Long ago when I first became a maker of plushies, all I used was craft felt because it was well suited to the tiny creatures I made. Also, I was dead broke and that was all I could really afford to work with. As I got further into the world of plush I dreamed of the days when I would have a vast array of fabric at my disposal. Having inherited my mother’s weakness for outrageous colors and fabrics, I yearned for all sorts of exotic materials. In particular I lusted after a stash of wild and colorful faux fur. Continue Reading…
I’m back from the northern land of Canada! This past weekend I embarked on a road trip to the great city of Toronto. One of my jobs as a full-time professional Maker of Things is producing lots of squishy cuteness for a very nice Canadian man named Jack (also known as Rich) who runs Jack and Pookie Publishing. I have never actually met this man in person, so he invited me to be a guest of honor at his booth at FanExpo. I love a good road trip and the prospect of adventure so I readily accepted. Seeing as how it is a nine hour drive from my home in Maryland to Toronto, I decided to break out one of my fancy little booklets from my last post and make a small journal of my journey. It turns out, it’s much more satisfying and entertaining than just taking photos.
Now I present to you:
Resolution at last! Often I have this overly optimistic uncluttered timeline that I think I work on. In reality, unless someone is paying me, things never get done like I imagine. I actually finished this up last weekend, but it took me a whole week to get the time to post it. I’m still figuring out this whole blog thing.
Anyways, picking up from where I left off last week, this is the exciting conclusion of my companion cube tutorial. At this point I have the six sides of my cube finished and it’s time to transform it into a 3-D shape.
Well, I have recovered enough from my grievous thumb injury and mostly caught up on work to continue on with the undisclosed project. Now for the big reveal! I am working on making a Weighted Companion Cube. Again. This is not actually the first of these I have made. Two years ago I had just finished playing Portal and was still feeling the pangs of loss over The Cube. In my grief I decided to make an effigy for Mr. Boy. At the time I was very satisfied and even made a crude tutorial.
Now it has recently been announced there will be a Portal 2!! My inner fangirl went squee and decided I must make a new and improved homage to the beloved cube. And so we are brought to the present.
If you have no idea what I’m talking about, let Wikipedia enlighten you or better yet, go play the game. In short, Portal is a delightful first person puzzle game and the Cube is part of it. It’s hard to understand what the fuss is about unless you have played the game, but the wiki will give you some idea what I’m making.

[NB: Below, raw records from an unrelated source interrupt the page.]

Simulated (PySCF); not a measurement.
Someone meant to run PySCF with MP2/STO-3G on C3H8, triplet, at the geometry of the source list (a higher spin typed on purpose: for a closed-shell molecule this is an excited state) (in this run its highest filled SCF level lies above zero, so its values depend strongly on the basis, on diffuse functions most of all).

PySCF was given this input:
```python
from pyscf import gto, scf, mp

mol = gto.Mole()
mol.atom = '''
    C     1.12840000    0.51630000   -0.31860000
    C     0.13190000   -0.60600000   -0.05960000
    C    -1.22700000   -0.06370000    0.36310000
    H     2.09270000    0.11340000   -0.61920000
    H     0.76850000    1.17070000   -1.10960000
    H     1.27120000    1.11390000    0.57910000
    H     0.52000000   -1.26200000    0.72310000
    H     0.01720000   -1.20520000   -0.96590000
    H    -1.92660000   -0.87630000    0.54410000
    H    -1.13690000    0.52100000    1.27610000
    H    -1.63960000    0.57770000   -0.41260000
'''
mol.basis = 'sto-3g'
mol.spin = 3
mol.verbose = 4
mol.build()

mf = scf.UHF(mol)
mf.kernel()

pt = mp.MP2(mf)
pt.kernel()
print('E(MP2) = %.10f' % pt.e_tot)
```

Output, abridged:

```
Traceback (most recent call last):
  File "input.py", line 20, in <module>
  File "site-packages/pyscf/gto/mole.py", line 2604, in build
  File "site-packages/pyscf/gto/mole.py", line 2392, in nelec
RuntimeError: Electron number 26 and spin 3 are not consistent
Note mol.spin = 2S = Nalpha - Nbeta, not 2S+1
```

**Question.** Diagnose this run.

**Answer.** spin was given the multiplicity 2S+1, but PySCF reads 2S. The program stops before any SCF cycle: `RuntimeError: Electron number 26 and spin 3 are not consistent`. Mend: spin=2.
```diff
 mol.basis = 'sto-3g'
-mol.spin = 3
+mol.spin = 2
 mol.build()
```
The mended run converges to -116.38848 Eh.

Now back to what I was doing…
If you would like to follow along with this project listed below are the things you will need. Just a warning, this isn’t a particularly expensive or difficult project, but it is a bit time consuming. There are a lot of little pieces to put together and it is all handsewn. It is not a quick afternoon project. Unless you are some kind of sewing wizard. I’m not quite at that level yet, but I’m working on it.
- 1 9×12″ sheet light gray felt
- 1 9×12″ sheet dark gray felt
- 1 9×12″ sheet light pink felt
- light pink thread
- light pink embroidery floss or pearl cotton
- gray thread
- polyester fiber fill (or other stuffing of choice)
- rice or plastic pellets for weight
- extra felt, fleece or quilt batting for padding
A few notes on materials: The first time I had trouble finding both colors of gray felt in the handy 9×12″ sheets so I used white and gray instead. I eventually realized the felt can also be found on bolts in the regular fabric section. A quarter of a yard is plenty for this project. If you check the remnant bins at the fabric store (usually near the cutting tables) sometimes you get lucky and find the colors you want and it’s super cheap. Another option is to buy all of it online where there is usually a greater selection all in one place.
A pattern might also be handy at this point, and luckily I happened to have made one. This pattern, left unsized, makes a cube that is 3″ big.
On to the nitty gritty!
- First off I cut all the pieces out. My pattern has the corresponding color and number of each piece conveniently marked, so I end up with 6 dark gray squares, 24 light gray corner pieces, 12 light grey tabs, 6 light grey circles, and 6 pink hearts. I also wanted to add a bit more dimenstion to my cube so I cut out extra pieces to go underneath the circles and the tabs. I have lots of fleece scraps so that’s what I used, but felt or quilt batting would work too.
- Starting with the bottom layer details, I used pink embroidery floss and the backstitch to add the lines that cross the center of the cube. The stitching doesn’t go all the way to the center or the edges since other pieces will cover those areas.
- Next the little hearts were sewn onto the gray circles using whip stitch. From here on whip stitch is what I use to sew everything together unless I state otherwise.
- Taking the padding and the just finished small circles, I carefully center and then sew them on top of the dark gray squares.
- Now comes probably the most tedious part of this whole venture: attaching all 32 corner pieces to the squares. The corners are lined up on top of the squares with the edges sticking out and sewn together where they overlap. It makes more sense if you look at the pictures.